Friday, November 11, 2011

Acting My Age

So what if I don't act my age?

Maybe I feel more like a 17 year old sometimes. What's weird about being 51 is that I am all the people I have been, not just THIS person at THIS age. I AM that teenage girl who knew the power of my sexuality and used it. And I am the 23 year old recluse who cut off all my hair and stayed home to read erotic novels and screenplays for a living. And the 32 year old mother of three small children, married and living in Portland, having a long distance romance with a family friend. And the 37 year old back in the Bay Area living in a tiny hippie beach town and commuting to San Francisco to support my family, and partially insane from the pressure. And the 45 year old working two full time jobs with three teenagers at home and completely insane with the pressure, spending money wildly to compensate for the absolute lack of free time or privacy. 

And at every age, I was always looking for love. And love always found me.

Maybe I've always been a little bit insane. I've always wanted more, and taken on more than I could handle. Arianne thinks it's what keeps me happy: to have too much going on in my life.

And now I'm the woman with three mostly grown children, all older and wiser than I was at 17...And I'm still married, and still wanting more.

Maybe I'm greedy. Maybe I'll never be satisfied. I admit that I want it all...I want my husband to be there for me when I need him. I know what he is capable of, and I am grateful. But I still want more than he can give me.

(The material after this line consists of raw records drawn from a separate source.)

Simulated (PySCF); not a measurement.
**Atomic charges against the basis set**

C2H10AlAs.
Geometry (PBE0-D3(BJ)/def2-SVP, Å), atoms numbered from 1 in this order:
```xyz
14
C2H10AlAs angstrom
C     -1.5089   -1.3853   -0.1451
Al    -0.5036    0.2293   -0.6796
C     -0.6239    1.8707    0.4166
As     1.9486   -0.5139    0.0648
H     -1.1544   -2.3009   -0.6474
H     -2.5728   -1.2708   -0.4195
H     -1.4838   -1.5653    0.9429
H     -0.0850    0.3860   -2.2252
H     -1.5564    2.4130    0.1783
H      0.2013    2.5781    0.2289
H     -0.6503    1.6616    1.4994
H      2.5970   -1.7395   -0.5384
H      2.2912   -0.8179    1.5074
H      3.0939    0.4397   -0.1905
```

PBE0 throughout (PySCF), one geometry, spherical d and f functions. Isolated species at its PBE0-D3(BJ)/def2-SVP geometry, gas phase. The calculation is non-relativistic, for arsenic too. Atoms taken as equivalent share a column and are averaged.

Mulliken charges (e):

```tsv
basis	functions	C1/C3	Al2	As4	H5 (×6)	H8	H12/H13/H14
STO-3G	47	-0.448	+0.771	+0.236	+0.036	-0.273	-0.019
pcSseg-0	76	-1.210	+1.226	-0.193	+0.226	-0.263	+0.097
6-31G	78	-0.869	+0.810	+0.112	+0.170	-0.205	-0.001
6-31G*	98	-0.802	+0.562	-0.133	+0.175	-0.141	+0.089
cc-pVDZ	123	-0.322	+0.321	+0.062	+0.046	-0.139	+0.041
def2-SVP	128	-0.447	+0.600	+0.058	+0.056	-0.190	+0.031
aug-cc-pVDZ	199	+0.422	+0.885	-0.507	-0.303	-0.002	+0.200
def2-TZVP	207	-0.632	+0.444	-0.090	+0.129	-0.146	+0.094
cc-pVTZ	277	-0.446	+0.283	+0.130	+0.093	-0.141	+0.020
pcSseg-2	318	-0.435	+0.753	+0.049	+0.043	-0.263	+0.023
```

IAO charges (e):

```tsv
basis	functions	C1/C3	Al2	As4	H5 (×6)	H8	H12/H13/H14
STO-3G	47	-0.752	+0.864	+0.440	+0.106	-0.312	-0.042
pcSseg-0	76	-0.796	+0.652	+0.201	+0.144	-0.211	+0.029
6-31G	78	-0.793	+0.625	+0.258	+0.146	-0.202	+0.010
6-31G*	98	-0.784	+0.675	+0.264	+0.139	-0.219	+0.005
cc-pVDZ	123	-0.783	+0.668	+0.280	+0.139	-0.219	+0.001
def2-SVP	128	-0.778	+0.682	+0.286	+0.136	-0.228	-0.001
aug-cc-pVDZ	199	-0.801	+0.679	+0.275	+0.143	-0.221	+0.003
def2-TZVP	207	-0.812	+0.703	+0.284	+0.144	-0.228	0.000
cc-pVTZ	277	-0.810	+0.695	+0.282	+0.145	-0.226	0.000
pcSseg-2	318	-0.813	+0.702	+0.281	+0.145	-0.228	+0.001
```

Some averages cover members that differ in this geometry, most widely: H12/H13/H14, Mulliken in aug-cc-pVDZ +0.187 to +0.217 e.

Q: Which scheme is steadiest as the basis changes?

I am finding a new freedom in accepting that the husband I chose will never support me financially. It's nothing new, but accepting that truth frees me from years of resentment, and allows me to love him for all that he does offer. And he offers a lot. He's always been honest about the limitation of his financial support. Why has it taken so long to accept? It's a relief.

I am responsible for myself. For my own happiness. And I finally get that I am also responsible for my own financial security. I officially release my husband from that pressure. He never accepted that responsibility to begin with, so I am releasing something internal, something false, something that was corrosive inside me, some orphaned notion that came between us and that I no longer need. I am officially financially independent. And it feels right. So I have a little debt? Who doesn't. It's my debt. I'll take care of it.

I am happy when I'm alone. I want more time with myself. To nurture the person who existed before the crazed hormonal breeding and getting in debt phases of life. I am that person before I had kids, before marriage. Before debt. Beyond all activities. Underneath the surface. There is a person, the 'I' that exists before and after.

When you turn 50 you realize you are over half way there. No denying it. The ratio of time left alive over the time already spent is getting smaller and smaller, and time goes faster and faster until you blink and a year has passed, and you blink again and you are on your deathbed looking around and wondering if you loved all the right people enough, and you hope that you told them, and hope they are all right there with you and holding your hand as you face the ultimate fear.

When you are 51 you have no time to waste, and you don't give a shit anymore what other people think. Because you KNOW you are in living in your integrity. You can act 17 and 23 and 32 and 45 all on the same day.

When you are 51 you can have a lover if you want one. And it's your business.

Is that what I want? If it is, I have no doubt a lover will find me.

1 comment:

  1. What a great piece, Kim. I just turned 49 and have been having similar thoughts. Love your writing so much! And if I can find time tonight after I get the kids to bed maybe I will be inspired to pen some of my own similar reflections.